The Orthodoxy Journal · May 18, 2026

The Four Levels of AI Citation Error

Magistrate Judge Gorenstein's taxonomy: from typos to fabrications, with the threshold for sanctions drawn at category four.

By The Orthodoxy Editors · 5 min read

Most attorneys following AI sanctions cases know the general shape of the problem. An attorney uses generative AI. The tool produces citations. The citations turn out to be fabricated. Sanctions follow.

What most of those cases have not done is explain precisely what "fabricated" means, or map the full spectrum of ways AI citation errors differ from each other. An opinion issued on April 29, 2026 by U.S. Magistrate Judge Gabriel W. Gorenstein in the Southern District of New York does exactly that.

Jimenez-Fogarty v. Fogarty et al., 24 Civ. 8705 (S.D.N.Y. Apr. 29, 2026), is the most analytically useful document a court has produced on this subject. If you use AI in your research or drafting practice, it is worth reading in full.

The Court's Four-Category Taxonomy

Judge Gorenstein's opinion begins with something no prior sanctions order has done: a careful sorting of citation errors into categories, with an explicit statement of which the court would and would not treat as sanctionable.

Category 1: Citations to real cases at the wrong volume or page number. The case exists, it supports the proposition, the reporter location is just wrong. The court excluded these from its analysis. (Id. at 2 n.3.)

Category 2: Citations with the wrong case name but a correct reporter citation. The case is real, the argument holds, the name is wrong. Also excluded. (Id. at 2 n.4.)

Category 3: Citations to real cases whose holdings are completely mischaracterized. The case exists and was found. It just says the opposite of what the brief claims it says. The court called these "grossly misleading and perhaps deserving of sanctions" but set them aside to focus on the most severe category. (Id. at 2-3 n.5.)

Category 4: Cases that cannot be located at all, or found at the cited reporter but having nothing to do with the proposition cited. The court called these "completely made up." (Id. at 3.) This is the category that produced the Rule 11 finding and the $2,500 sanction.

This taxonomy tells you that not all AI citation errors are equal, and that courts are starting to analyze them with precision. A typo in a reporter citation is different from a fabricated case. A mischaracterized holding is different from a nonexistent one. Each category reflects a different failure in the verification process.

What Verification Actually Requires at Each Level

The Second Circuit stated the standard in Park v. Kim, 91 F.4th 610, 615 (2d Cir. 2024), and Judge Gorenstein quoted it directly: "At the very least, the duties imposed by Rule 11 require that attorneys read, and thereby confirm the existence and validity of, the legal authorities on which they rely." (Id. at 6.)

Working through the taxonomy, that standard requires something different at each level.

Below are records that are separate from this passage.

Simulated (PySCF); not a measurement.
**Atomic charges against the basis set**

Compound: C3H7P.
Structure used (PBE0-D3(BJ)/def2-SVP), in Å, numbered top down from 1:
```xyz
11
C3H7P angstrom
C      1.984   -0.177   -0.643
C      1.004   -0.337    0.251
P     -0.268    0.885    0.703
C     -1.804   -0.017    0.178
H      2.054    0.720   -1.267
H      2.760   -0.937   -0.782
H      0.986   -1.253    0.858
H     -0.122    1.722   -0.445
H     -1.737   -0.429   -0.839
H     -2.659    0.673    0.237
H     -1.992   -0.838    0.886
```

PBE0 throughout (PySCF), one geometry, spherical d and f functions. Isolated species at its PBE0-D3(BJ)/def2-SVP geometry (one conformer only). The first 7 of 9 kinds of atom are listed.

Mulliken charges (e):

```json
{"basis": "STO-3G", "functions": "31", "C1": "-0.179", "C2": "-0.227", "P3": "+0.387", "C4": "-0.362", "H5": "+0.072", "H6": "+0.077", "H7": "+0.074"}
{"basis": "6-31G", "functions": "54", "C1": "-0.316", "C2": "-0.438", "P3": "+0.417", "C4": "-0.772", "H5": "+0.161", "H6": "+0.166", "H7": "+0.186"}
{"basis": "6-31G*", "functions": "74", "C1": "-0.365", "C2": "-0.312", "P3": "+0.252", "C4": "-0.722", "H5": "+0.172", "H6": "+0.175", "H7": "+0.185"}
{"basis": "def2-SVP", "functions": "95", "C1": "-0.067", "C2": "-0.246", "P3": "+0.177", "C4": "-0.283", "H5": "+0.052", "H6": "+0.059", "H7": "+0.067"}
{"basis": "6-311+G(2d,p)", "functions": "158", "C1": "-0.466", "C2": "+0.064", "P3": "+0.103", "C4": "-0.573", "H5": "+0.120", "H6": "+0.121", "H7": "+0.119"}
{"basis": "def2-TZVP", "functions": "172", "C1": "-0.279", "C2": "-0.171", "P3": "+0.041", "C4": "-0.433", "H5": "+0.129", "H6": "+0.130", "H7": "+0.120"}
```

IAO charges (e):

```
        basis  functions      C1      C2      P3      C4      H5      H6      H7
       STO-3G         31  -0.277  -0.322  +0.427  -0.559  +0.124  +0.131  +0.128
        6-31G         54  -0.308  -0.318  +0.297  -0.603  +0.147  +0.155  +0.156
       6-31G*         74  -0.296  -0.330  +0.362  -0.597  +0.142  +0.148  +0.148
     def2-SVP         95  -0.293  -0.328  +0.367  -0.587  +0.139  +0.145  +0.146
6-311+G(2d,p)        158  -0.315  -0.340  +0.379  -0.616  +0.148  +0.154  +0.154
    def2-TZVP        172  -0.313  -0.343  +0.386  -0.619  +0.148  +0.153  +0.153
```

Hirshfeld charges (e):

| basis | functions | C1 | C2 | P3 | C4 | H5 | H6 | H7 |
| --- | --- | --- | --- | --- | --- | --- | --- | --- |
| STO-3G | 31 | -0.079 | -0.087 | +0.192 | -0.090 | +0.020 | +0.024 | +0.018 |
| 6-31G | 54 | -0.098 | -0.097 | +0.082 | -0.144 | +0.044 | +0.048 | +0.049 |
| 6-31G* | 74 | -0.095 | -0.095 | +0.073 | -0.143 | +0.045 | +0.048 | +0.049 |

For Categories 1 and 2, the fix is straightforward: pull the case, confirm it exists at the citation given. Any attorney who retrieves the actual opinion catches a wrong reporter or wrong case name immediately.

For Category 3, the requirement is more demanding. You have to read the case closely enough to confirm it actually says what you are claiming it says, not just that it exists. An AI tool will confidently summarize a holding in a way that supports your argument. The only check is reading the opinion yourself and confirming the holding at the specific passage you are relying on.

For Category 4, the requirement is the same, but the consequence of not checking is total. There is no case to read. The first time you would discover it does not exist is when opposing counsel or the court looks it up.

The Mitigation Roadmap: What Avoiding Bad Faith Requires

The opinion also does something no prior order has done with this much clarity: it explains precisely what mitigation looks like, by distinguishing two cases where courts found no bad faith despite fabricated citations appearing in filed briefs.

In United States v. Cohen, 724 F. Supp. 3d 251 (S.D.N.Y. 2024), no bad faith was found because the attorney had some reason to believe the citations had been vetted — they came from a client who was also a lawyer — and the attorney accepted responsibility fully. (Id. at 14-15.)

In Hall v. Academy Charter School, 2025 WL 2256653 (E.D.N.Y. 2025), no bad faith was found because the attorney provided a complete and honest account of what happened, the circumstances were genuinely unusual, and responsibility was accepted without qualification. (Id. at 15.)

In both cases, the attorneys did three things: gave a complete and specific account of what occurred and why, identified the source of the fabricated citations, and accepted responsibility without minimizing. The attorney in Jimenez-Fogarty did none of these. She gave vague and contradictory explanations across multiple filings, declined to name the AI tool even after being directly ordered to describe the drafting process, and described the errors as "not uncommon in complex litigation." (Id. at 14.)

The court was direct: "Regret and apologies are not necessarily enough to avoid the imposition of sanctions for the submission of non-existent legal authority." (Id., citing Benjamin v. Costco Wholesale Corp., 779 F. Supp. 3d 341, 350 (E.D.N.Y. 2025).) What is enough, Cohen and Hall show, is transparency, specificity, and genuine acceptance of responsibility.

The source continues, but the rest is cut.